This was a year of firsts and the start of a new era in Alaska politics. Low oil prices lead to discussions that will shape the path of our state moving forward.

Alaska faced its biggest financial challenge since statehood, with a multi-billion dollar gap between the amount of money the state brought in from oil and the amount needed for state services.

“We have reached a point in our state’s history that we need to be looking sort of beyond oil a bit,” Gov. Bill Walker told reporters at a press conference during the legislative session.

Former Gov. Tony Knowles echoed the sentiment in an interview on KTVA’s Frontiers program in March.

“We will eat through two of our savings accounts within the next couple of, three years,” Knowles said. “When that happens, it will initiate an economic disaster.”

For the first time, the Alaska Senate approved a plan to use part of the money for dividend checks to solve the state’s budget problem. The Alaska House Finance Committee rejected the proposal. Ultimately, Walker made history — he vetoed half of the money for 2016 dividend checks.

“It’s not the popular thing to do but it’s the right thing to do,” Walker said at the time.

Looking for money beyond oil, Walker introduced the state’s first statewide income tax proposal since the 1980s.

“I don’t like taxes at all, but it’s not a matter of what I like or don’t like, it’s a matter of what Alaska needs,” Walker said of the proposal.

Alaska once seemed closer than ever to getting a natural gas pipeline with three big oil companies partnering on the project, but that changed this year when those partners pulled out.

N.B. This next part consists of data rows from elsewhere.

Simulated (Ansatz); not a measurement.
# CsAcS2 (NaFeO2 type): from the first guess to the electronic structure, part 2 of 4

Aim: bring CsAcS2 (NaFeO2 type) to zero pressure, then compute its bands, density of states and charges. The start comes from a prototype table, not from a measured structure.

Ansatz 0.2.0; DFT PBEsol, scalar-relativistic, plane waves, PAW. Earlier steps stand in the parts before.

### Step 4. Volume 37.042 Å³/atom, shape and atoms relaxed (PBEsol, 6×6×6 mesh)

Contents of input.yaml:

“That means it will likely be of more cost to the state, and we are really trying to balance our essential state services,” Rep. Geran Tarr said of the change.

Alaska made political strides in other areas. Lawmakers updated the state’s Military Justice Code for the first time since the 1950s, after allegations of sexual assault and corruption in the Alaska National Guard.

“Soldiers need to understand or see that, hey, when somebody makes a mistake or willfully does something wrong, or they’re just bad actors, the command has the ability to do something about it,” U.S. Army Col. Lee Knowles said of the new code.

For the first time in recent memory, an Alaska community recalled its mayor, when receipts showed the North Slope Borough’s Charlotte Brower spent thousands of dollars of borough money on purchases that benefited her own family, including a trip for her children and grandchildren to a celebrity basketball camp.

The political scene heated up during the 2016 election cycle. An Alaska House race on the North Slope came down to just a handful of votes, and a mistake at the polls sparked a lawsuit.

The 2016 election tipped the scale of power in the Alaska House of Representatives. For the first time since 1992, Democrats are now in charge. Lawmakers are navigating uncharted territory with big changes still on the horizon.

The Legislature’s overhaul of the criminal justice system this year, known as Senate Bill 91, is controversial. It’s likely to come up for discussion, along with the budget, next session.

The Alaska Legislature also suffered the loss of one of its own with the death of Rep. Max Gruenberg in February. Ivy Spohnholz was selected to replace him, and legislators pledged to continue the bills he’d introduced before his death. With more than 20 years in the Alaska Legislature, Gruenberg was the longest serving lawmaker in the Alaska House.